Strategy evolved to level imports with exports, remittances: Miftah

Govt decision to restrict imports resulted in only $2.609bn imports till July 18, finance minister says

Islamabad: Federal Minister for Finance and Revenue Miftah Ismail on Wednesday said that the government has taken result-oriented measures to level imports with exports and remittances.

“We are trying to bring imports almost equal to exports and remittances. Because we do not have space in foreign exchange reserves to reduce these and we also do not have other reserves. So we want to strike balance between imports exports and remittances,” the federal minister said while addressing a press conference.

The minister said that soon after assuming the power, the government initiated measures to reduce imports and it achieved success in June when the non-energy import bill reduced by 15%.

However, he added that energy imports increased due to price-hike in international market and import bill surged by 120% last month. He said that there were imports of $7.4 billion last month including $3.7 billion energy and $3.7 billion other imports.

He said the government had taken many measures including improving LC margins, banning assembled vehicles and mobile phones. It also reduced speed of local manufacturing of cars, vehicles and fridges. It also made it mandatory for $1 lac LC to get permission from State Bank of Pakistan.

All this worked and bore fruit as till July 18, there were only $2.609 billion imports, indicating that there would not be more than 5.5 billion imports throughout the month. Last month it was $7.5 billion, so 2 billion was reduced. The current account deficit would also reduce, he said.
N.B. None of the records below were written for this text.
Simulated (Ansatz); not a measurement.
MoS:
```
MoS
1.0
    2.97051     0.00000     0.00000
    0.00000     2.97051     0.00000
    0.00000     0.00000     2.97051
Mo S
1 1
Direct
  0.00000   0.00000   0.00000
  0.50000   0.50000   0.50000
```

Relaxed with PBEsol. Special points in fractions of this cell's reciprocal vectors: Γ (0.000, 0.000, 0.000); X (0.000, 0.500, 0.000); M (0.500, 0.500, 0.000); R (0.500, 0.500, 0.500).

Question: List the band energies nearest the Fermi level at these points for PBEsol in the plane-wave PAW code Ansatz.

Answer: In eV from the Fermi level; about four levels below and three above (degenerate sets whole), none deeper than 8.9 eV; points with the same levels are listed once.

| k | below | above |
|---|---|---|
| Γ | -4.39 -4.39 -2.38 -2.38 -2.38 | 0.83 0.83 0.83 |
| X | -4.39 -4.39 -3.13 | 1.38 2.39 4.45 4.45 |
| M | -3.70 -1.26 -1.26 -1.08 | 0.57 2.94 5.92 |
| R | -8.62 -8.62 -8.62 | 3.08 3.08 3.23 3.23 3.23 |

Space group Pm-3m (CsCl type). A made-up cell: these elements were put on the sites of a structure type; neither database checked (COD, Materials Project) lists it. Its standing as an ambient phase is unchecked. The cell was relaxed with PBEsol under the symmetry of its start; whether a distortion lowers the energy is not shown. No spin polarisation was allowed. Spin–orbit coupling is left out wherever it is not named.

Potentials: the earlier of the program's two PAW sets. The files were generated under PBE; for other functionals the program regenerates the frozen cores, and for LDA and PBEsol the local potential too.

The minister said, last year there was $48 billion trade deficit and $17 billion current account deficit, which is not affordable for Pakistan. However, it is encouraging that the measures the government had taken helped reduce imports.

He said when diesel was sold on subsidy, many dealers had hoarded the commodity for their benefit and currently there were around 60 days diesel against usual 8 days. So there would be less import demand, hence energy imports would reduce. Likewise, fuel prices have also moderated in the international market and have impact on country’s imports.

He said, the economic fundamentals of trade have been corrected as imports are almost equal to remittances and exports. There is little CAD, which could be financed.

The minister said, the Extended Fund Facility agreement with International Monetary Fund was on track and there was no issue that could halt it. He said Pakistan had already met all the prior requirements for the fund. He said the loan money would be transferred after formal approval by IMF board.

He said, this would open up financing from World Bank and Asian Development Bank and bring bout billions of dollars in the country.

He said, IMF was of the view $4 billion funding gap still existed which he said would be bridged by many sources as one of a friendly country had offered $1.2 oil financing, which would be finalized within a couple of days.

Likewise, another country would invest $1 to $2 billion in Pakistan Stock Exchange (PSX) whereas another country had promised $200 to $300 million gas on deferred payments.

In addition, he said, another friendly country offered $2 billion deposits and yet another friendly country would provide 2 billion SDRS (more than $2 billion)

Talking about the depreciation of rupee, the minister said that the local currency had depreciated against dollar whereas it had strengthened against Pound, Euro and Japanese Yen. He said, dollar has witnessed 22 years high appreciation against all currencies.

He however admitted that the current political situation in the country was one of the reasons for rupee depreciation.

In fact the minister while quoting SBP said that in terms of real effective exchange rate the rupee has depreciated by 3 percent since December keeping in view inflation.

The minister said that overall the economy was performing well. The revenue collection was witnessed at Rs751 billion during the month of June 2022, a 30 percent increase while the government also paid Rs40 billion DLTL and Rs35 billion to exporters. The Large Scale manufacturing was also well on track.

He expressed government’s resolved to enhance tax to GDP ratio in addition to bringing down budget deficit within couple of months.

He said, the government incentivized agriculture sector to enhance wheat production. He said the government had purchased 5 million tons of wheat and allowed import of 3 million more tons to build strategic reserves.

Likewise, it imported 0.2 million tons of urea at lowest rate of $500. The minister said, decision to export excessive sugar would be taken after consulting Sugar Advisory Board.